In recent years, Chinese fintech 3.0, represented by technologies such as artificial intelligence, Big Data, cloud computing and blockchain, has transformed the development of Chinese society. In the near future, fintech is expected to play a significant role in ensuring stable funding for companies caught in the current extraordinary situation. Indeed, on January 31, the Beijing Local Financial Supervision and Administration issued a notice to strengthen financial support measures with fintech while promoting prevention and control of the epidemic.
Finance plus technologies
In fact, mitigating the financing difficulties of small and micro businesses is one of the main roles of fintech.
The new notice urges local financial institutions to offer more financial support to businesses by appropriately lowering interest rates and fees. These measures are intended for small and micro enterprises in the fields of production, distribution and transport of epidemic-prevention equipment, as well as enterprises in the fields of wholesale and retail, housing, catering, logistics and transport, and tourism and culture affected by the epidemic. According to the notice, there is a need to increase the use of technical tools to improve the security, convenience and availability of financial services through smart finance, mobile finance and online services.
It should be noted that fintech is already in wide use in China, where it is seen in particular in electronic payment, telehealth, smart rural finance, electronic social security cards, and services on campuses. In
recent years, a number of financial functions such as paying fees and requesting information about contingency funds have been offered by banking and payment applications such as Alipay.

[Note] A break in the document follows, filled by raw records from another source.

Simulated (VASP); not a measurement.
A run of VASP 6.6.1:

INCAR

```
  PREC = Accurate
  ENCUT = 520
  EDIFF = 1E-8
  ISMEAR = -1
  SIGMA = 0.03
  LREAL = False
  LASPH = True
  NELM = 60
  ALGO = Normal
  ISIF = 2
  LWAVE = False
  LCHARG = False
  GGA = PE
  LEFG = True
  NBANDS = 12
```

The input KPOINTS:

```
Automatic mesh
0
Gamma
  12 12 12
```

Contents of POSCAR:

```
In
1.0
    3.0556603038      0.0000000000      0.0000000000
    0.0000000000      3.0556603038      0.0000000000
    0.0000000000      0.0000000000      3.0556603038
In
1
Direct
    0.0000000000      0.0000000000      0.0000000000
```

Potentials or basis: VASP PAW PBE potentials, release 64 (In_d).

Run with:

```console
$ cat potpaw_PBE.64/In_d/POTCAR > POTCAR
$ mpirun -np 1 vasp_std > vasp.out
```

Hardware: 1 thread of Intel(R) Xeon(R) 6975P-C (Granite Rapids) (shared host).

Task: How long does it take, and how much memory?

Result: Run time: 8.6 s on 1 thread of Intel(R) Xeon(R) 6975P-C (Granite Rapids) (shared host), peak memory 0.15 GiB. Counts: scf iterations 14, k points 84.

Among the many applications of fintech, that of offline payment is by far the most frequently used. In January, according to the People’s Bank of China, the country’s central bank, more than 60 institutions including China Unionpay, commercial banks and payment institutions were using facial recognition to conduct offline payments in a secure way. Consumers can therefore carry out purchase transactions without the need for either a mobile phone or a bank card, which is an important step in improving the financial transaction experience.
During 2020, new financial technologies are expected to to be applied to a broader range of activities. According to some experts, new technological models could significantly improve the payment efficiency. In the future, fintech will be used in cross-border payments, small and micro business payments and other areas to deepen application possibilities and integrate resources to help businesses enhance their operational efficiency.
As a matter of fact, many banks are already using facial recognition to improve transaction security, especially when opening class-ii bank accounts, transferring large amounts of money and withdrawing cash.
Strengthening supervision
“The essence of fintech lies in finance, hence supervision needs to be strengthened,” Yin Yong, Vice Mayor of Beijing, said at the 3rd China Internet Finance Forum 2019, held on December 17, 2019 in Beijing.
Speaking of supervision, Yin said that the use of flexible management methods should be explored, for example, through making information and products publicly available to create an inclusive and prudent supervisory tool based on legal compliance and protection of consumer rights.
This tool is the so-called “regulatory sandbox” which was recently launched in its Chinese version. On December 5, 2019, the Chinese central bank took the initiative to implement a fintech innovation supervision pilot project in Beijing. It was followed, starting from the end of 2019, by the approval of pilot projects related to the application and supervision of fintech in 10 provinces and cities in the country, namely Beijing, Shanghai, Jiangsu, Zhejiang, Fujian, Shandong, Guangdong, Chongqing, Sichuan and Shaanxi. The development of Chinese fintech has therefore entered an era of supervision.
According to Li Wei, Director of the Science and Technology Department at the People’s Bank of China, it is important for this “regulatory sandbox” to comply with China’s national conditions. An important feature of the “regulatory sandbox” is that it helps control risks in certain important areas. Among other things, the pilot projects include a risk compensation mechanism.
On January 14, the first six pilot applications were released to the public. This first batch consists mainly of products to be used in the field of finance, including the Internet of Things, artificial intelligence, Big Data and other relevant technologies. The aim is to alleviate financing difficulties of small and micro businesses, to improve the convenience of financial services and to broaden financial service channels.
“The objective of the sandbox pilot project is to offer certain policy exemptions to innovation projects in a strict regulatory environment, to alleviate concerns about innovation in the field of fintech. At the same time, through advanced institutional arrangements, the legitimate rights and interests of consumers of financial services can be protected to achieve a dynamic balance between financial innovation, legal compliance and consumer protection,” said Xue Hongyan, Assistant to the Dean of the Suning Financial Institute, an affiliate of the leading Chinese commercial enterprise, Suning Holdings Group.
While introducing the Beijing pilot project, Huo Xuewen, head of the Beijing Municipal
Bureau of Financial Work, said that in the past, many innovations exceeded regulatory limits or constraints, which resulted in increased risks. In other words, the “regulatory sandbox” provides a secure space for fintech innovation.
Che Ning, Deputy Secretary General of the Beijing Internet Law Association, said it was particularly important to fine-tune the “regulatory sandbox,” stressing that this process should be coordinated with the promotion of the law. In the future, there is a need to promote self-discipline within the organizations concerned and improve existing legislation at both the central and local levels. This will turn the “sandbox” into a real supervision tool, he said. CA
Sandbox tests are expected to have a clear objective (e.g., reducing costs to consumers) and to be conducted on a small scale. Businesses will test their innovation for limited duration with a limited number of customers.